New parking policies may kick in this spring, making it easier to find a spot for your car downtown.
City of Boulder officials are recommending raising the cost of street parking to $2 per hour across much of the city’s downtown. The change is part of a strategy to free up spaces for visitors by encouraging more turnover at meters.
The price hike would affect several blocks on Spruce, Pearl and Walnut Streets near downtown, according to a memo shared with the Transportation Advisory Board on Monday, Oct. 10, 2022. City staff recommended making the changes in April 2023.
Currently, parking across the city is $1.50 per hour and free for at least 15 minutes. With the proposed changes, city officials hope more people will use the city’s public parking garages, where the rates are generally $1.25 per hour. The city’s parking garages, on average, are about half full during times of peak demand, according to the city.
City officials are also considering changes to a neighborhood parking permit program that requires people to have annual passes to park for more than two to three hours in certain neighborhoods, including Whittier, Mapleton Hill and Chautauqua. The program is in part aimed at “preserving the character of our neighborhoods.”
The permitting program is the reason some workers who cannot afford to live downtown go through the hassle of moving their cars every few hours to avoid otherwise steep charges. Parking fines start at $30.
City staff recommend increasing the cost of the annual permit to $40, up from $30. Similar permits are free in Boston and cost $25 in Austin, $50 in the District of Columbia and $165 in San Francisco.
The annual permits are much less expensive for neighborhood residents than commuters traveling downtown for work.
Permits for commuters to park in these neighborhoods cost $420 per year and must be renewed each quarter. Downtown parking garage permits can cost nearly $2,000 per year. A mobile vendor permit for people who work in these neighborhoods, such as landscapers and home cleaners, costs $75 per year.
Questions of equity
The higher cost for commuters prompted a discussion about equity when city staff presented the proposed parking prices to the Transportation Advisory Board on Monday.
Many of the board members opposed reopening West Pearl to cars and have spearheaded projects to make the city’s busiest streets safer for walkers, cyclists and other nondrivers. But they also acknowledge half of the city’s workers commute into town by car, perhaps for some because they cannot afford to live in Boulder. Several argued the cost for parking should be more fair.
Board member Tila Duhaime, who used to work for Transportation Alternatives, a nonprofit New York-based organization advocating for cycling and pedestrian safety, said she does not believe the residential permitting program would square up with the city’s racial equity plan.
She said the maps of the city’s residential permitted parking areas match areas of concentrated wealth. “I think that should give us some real pause,” Duhaime said.

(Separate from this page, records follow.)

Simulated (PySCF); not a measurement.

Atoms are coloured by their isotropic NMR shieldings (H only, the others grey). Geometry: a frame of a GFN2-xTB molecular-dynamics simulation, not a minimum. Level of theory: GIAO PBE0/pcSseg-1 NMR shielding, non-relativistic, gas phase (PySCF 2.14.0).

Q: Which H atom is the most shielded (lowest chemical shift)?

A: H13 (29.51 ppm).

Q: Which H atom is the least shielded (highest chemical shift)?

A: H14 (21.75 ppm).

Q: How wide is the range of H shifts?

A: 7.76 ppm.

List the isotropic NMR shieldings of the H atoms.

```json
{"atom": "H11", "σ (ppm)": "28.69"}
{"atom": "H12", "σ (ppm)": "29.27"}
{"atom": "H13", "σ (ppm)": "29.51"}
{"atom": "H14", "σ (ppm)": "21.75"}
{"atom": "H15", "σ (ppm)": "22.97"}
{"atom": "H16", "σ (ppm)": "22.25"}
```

As part of the new parking strategy, a proposed city manager rule would make it harder for neighbors to petition to have their homes added to the neighborhood permit program.
It also includes a new process to remove certain streets from the program, potentially freeing up more affordable parking near downtown. To be removed, the street would have to fail to meet certain requirements for the program, such as parking occupancy, for at least three years before city staff considers making a change.
“It seems it’s designed to move as slowly as possible and to not ruffle feathers,” Duhaime told city officials.
The city is recommending an income-based discount for neighborhood parking permits. But under the proposed plan, the discount would only apply to residents — not commuters.
“While I understand and appreciate the thought of providing discounts for lower-income commuters, that would be contrary to our desire of encouraging other modes of transportation,” Cris Jones, the interim director for the Community Vitality Department, said in an interview.
The city provides a free RTD regional bus pass — which costs about $2,400 per year — to people who work in the downtown area, in part to drive down car use, a major source of the city’s greenhouse gas emissions.
Separately, city staff are recommending creating a working group to consider paid or permitted parking near open space trailheads. A 2018 study indicated 56% of people travel to open space trailheads by car. According to recent city data, parking near Chautauqua, Shanahan Ridge and Santitas have neared or reached full capacity at times. In the last year, peaking near Sanitas has been closed at times due to the construction of the Academy at Mapleton Hill, a housing project for older adults.
The Boulder City Council is scheduled to discuss the issue of parking on Nov. 3, 2022. The city is accepting public comments on the proposed metered and neighborhood parking policies until October 22.